SPRINGFIELD — The state’s various energy industries all had their say at a pair of House committee hearings Tuesday in which three widely discussed energy bills advanced with their sponsors promising further negotiations.
By the end of the spring legislative session, all three bills — Democratic Joliet Rep. Larry Walsh’s capacity market reform and a pair of carbon-cutting, clean energy job-creating bills carried by Chicago Reps. Ann Williams (HB 3624) and Will Davis (HB 2966) — could all be part of an omnibus energy reform package.
Central to the discussion is the existing Future Energy Jobs Act, which expanded the state’s carbon-cutting efforts in 2016.
Williams and Davis want to increase private investment in that act, which they say will lead to further cutting of carbon emissions and creation of clean energy jobs through various methods. Walsh’s bill would put the authority for procuring clean energy capacity for northern Illinois in the hands of the state, rather than federal markets.
Nuclear energy provider Exelon told the House Public Utilities Committee that if the clean energy progress resulting from FEJA is to continue, its industry will have to play an essential role. For that to be possible, Senior Exelon Vice President Kathleen Barron said, the Legislature will have to approve some version of Walsh’s House Bill 2861, the Clean Energy Progress Act, by the end of the session.
Barron said this bill would empower the Illinois Commerce Commission and the Illinois Power Agency to take over responsibility for procuring clean energy generation capacity in northern Illinois — a process currently controlled by the multi-state regional grid operator PJM.
This is necessary, she said, because recent changes to federal rules are pushing clean energy out of the market.
When a provider buys capacity from a grid, it is not buying electricity, but the guarantee that the market can meet consumers’ demand for electricity any given time.
The PJM market holds auctions for energy capacity three years out, so Barron said if action on the bill is not taken this spring session, it could delay the process by two years, until 2024, causing delays to carbon reduction in Illinois.
The Citizens Utility Board testified in favor of switching authority for capacity procurement to the ICC and IPA.
“As Exelon’s proposal shows, by putting Illinois in charge of its own clean energy policy, we have an opportunity to guarantee savings for consumers while greatly expanding renewable energy investment in the state,” the CUB said in a March 14 news release.
Barron said Exelon’s bill would contain protections against price gouging, locking in a lower rate in the first year of the program and allowing it to grow at only the rate of inflation.
But representatives of the fossil fuel industry called the measure a bailout for Exelon, and a nuclear energy watchdog group took exception to Exelon’s classification of itself as a “clean energy” provider.
Judith Lagano, senior vice president of NRG Energy, Inc., a natural gas provider, said her industry plays a “critical role in keeping the lights on,” and walking away from the PJM market would be walking away from lower energy costs. She was joined by about 35 NRG employees at the committee hearing.
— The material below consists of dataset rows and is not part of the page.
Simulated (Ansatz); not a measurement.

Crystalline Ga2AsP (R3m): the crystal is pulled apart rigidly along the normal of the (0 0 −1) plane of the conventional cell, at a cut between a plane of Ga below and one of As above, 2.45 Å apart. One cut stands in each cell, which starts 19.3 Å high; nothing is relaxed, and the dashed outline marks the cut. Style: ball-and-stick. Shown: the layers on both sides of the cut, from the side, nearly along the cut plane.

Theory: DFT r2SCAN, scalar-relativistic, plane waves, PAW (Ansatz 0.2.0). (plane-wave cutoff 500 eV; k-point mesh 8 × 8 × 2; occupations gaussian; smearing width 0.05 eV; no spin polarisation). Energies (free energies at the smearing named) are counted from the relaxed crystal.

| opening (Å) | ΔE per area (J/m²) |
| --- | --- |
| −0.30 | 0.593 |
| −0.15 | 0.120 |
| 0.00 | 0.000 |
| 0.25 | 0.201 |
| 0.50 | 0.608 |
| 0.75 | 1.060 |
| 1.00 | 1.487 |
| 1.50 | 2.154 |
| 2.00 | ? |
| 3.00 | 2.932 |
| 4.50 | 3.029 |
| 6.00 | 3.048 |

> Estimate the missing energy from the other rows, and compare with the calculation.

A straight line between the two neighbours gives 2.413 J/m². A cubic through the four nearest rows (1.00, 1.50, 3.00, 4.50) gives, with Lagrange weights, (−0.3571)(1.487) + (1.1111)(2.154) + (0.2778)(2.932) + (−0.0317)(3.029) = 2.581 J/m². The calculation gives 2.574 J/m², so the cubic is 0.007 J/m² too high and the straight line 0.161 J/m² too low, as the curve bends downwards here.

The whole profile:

David Kraft, director of the Nuclear Energy Information Service, an anti-nuclear power environmental organization, said the bill “disguises another bailout” for uneconomic nuclear reactors in “the language of a pseudo-market based capacity market reform.”
“The only way it seems we can move renewable energy forward and energy efficiency in the state is through a nuclear hostage crisis — in other words, renewables don’t move unless Exelon gets something for its nukes,” he said.
Kraft warned of the dangers of nuclear waste and said if Exelon’s financially troubled reactors closed, it would be beneficial for Illinois’ environment not to have several extra thousands of tons of nuclear waste housed in the state.
While Kraft said he believed the energy reforms didn’t go far enough, Republicans and fossil fuel representatives warned that rates could spike and downstate communities could be negatively impacted if the state moves toward 100 percent carbon-free emissions too quickly.
“I don’t want to throw one part of the economy under the bus in order to lift this other side up. … I think it’s important we all coexist together,” Rep. Chris Miller, an Oakland Republican, said, adding that the coal industry in his district could be negatively impacted by carbon-cutting legislation.
Clean energy advocates, on the other hand, said the goal is to add renewables to the market, not to edge other industries out. In Davis’ bill, this would be done by increasing the rate cap for renewable investment, which would add another $2 to $3 to residential customer bills “over a span of about eight years.”
Still, Illinois Coal Association President Phil Gonet said last week that coal is being left out of negotiations, even though it is a large energy provider which helps to keep costs low.
He said wind and solar are intermittent energies, while coal is always available, providing more consistency to the market. In 2018, he said, 54 percent of Illinois’ energy was generated by nuclear plants, 31 percent from coal, 7 percent from natural gas and 8 percent from renewables.
Republican Reps. C.D. Davidsmeyer of Jacksonville and David Welter of Morris argued for an “all-of-the-above” approach to energy, including all of Illinois’ various energy sectors in negotiations to increase renewables while keeping prices low throughout the state.
“I would love to move to renewables as soon as we possibly can, but the reality is it would be very difficult without impacting ratepayers drastically,” Welter said.